Wednesday, July 1, 2009

Vox Populi = Vox Dei?

Chris Kelly has an awesome piece up at Huffington Post about Gov. Sanford's patent inability to shut up. (Thanks, Susan.) Okay, it's not just about Sanford. It's about Sarah Palin, too, and really any politician who believes she should run for and stay in office because "God has opened a door." That metaphor, Kelly reminds us, comes from the Book of Revelations. He adds,
American Evangelicals love Revelation, because it doesn't make a lick of sense and then everything explodes. Kind of like Transformers: Revenge of the Fallen.
The whole piece is worth a read.

So, a question: Who is scarier, the politician who thinks the people want him to run, or the politician who thinks God wants him to run? I know, the voice of the people is the voice of God, but not really. Ross Perot was a serious egomaniac, but when he claimed that the American people were demanding leadership from someone like him because the two parties weren't providing it, he could at least point to a poll that, if you held it sideways and squinted, sort of backed up his point. But you can't poll God. I assume Mark Sanford's evening prayers are along the following lines: "Dear Lord, if you do not want me to remain in office and keep talking about my sexual liaisons, please signify now. [Pause] Thy will be done!"

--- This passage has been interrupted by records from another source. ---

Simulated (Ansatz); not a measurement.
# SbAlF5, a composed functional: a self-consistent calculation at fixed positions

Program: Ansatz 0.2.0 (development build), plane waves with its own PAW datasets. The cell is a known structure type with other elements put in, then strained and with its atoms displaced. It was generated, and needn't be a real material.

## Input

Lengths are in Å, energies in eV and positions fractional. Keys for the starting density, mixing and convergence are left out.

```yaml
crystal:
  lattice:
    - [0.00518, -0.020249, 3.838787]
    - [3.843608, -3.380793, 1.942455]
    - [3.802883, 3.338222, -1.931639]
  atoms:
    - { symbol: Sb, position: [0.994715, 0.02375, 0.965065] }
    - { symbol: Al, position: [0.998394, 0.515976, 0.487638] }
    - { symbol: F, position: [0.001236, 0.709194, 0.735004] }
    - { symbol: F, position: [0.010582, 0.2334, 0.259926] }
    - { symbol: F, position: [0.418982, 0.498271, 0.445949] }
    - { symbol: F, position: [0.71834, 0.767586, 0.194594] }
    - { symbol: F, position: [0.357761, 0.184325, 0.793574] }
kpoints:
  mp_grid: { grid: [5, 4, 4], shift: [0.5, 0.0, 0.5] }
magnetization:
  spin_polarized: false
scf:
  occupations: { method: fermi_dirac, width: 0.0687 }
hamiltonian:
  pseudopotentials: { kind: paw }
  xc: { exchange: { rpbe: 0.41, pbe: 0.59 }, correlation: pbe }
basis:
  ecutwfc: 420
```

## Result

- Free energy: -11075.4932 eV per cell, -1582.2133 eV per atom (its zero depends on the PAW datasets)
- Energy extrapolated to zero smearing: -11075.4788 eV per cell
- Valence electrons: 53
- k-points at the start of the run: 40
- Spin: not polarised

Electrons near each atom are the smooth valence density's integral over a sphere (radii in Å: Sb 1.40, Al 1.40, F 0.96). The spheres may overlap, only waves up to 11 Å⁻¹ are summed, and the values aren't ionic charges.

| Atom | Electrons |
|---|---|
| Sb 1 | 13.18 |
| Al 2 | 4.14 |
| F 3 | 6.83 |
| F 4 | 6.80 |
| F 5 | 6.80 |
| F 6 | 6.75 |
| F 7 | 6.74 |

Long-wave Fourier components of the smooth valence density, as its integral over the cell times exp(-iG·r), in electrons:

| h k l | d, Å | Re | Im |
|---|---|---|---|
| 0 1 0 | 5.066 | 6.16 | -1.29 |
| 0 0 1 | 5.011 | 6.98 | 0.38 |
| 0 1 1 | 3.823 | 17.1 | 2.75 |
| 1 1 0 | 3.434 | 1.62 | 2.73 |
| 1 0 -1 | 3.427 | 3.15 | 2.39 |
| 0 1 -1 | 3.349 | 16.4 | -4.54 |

There's an interesting partisan angle to this whole thing, too. I haven't seen the numbers, but I'm guessing that within the first 24 hours of Sanford's revelatory press conference, more Democrats than Republicans wanted him to resign. I'll bet those numbers are reversed today.

3 comments:

Milan said...

Great article! Just forgot to cover a key person: Mike Huckabee.

Milan said...

Great video of Sanford being turned away from voting in 2006!

http://www.youtube.com/watch?v=UuT7FxLICGA

Seth said...

Not sure if Huckabee belongs in the same group with Palin and Sanford. It seems like the key to his appeal is a deep knowledge of the Bible combined with an air of humility. The humility may be an act, but he's good at it.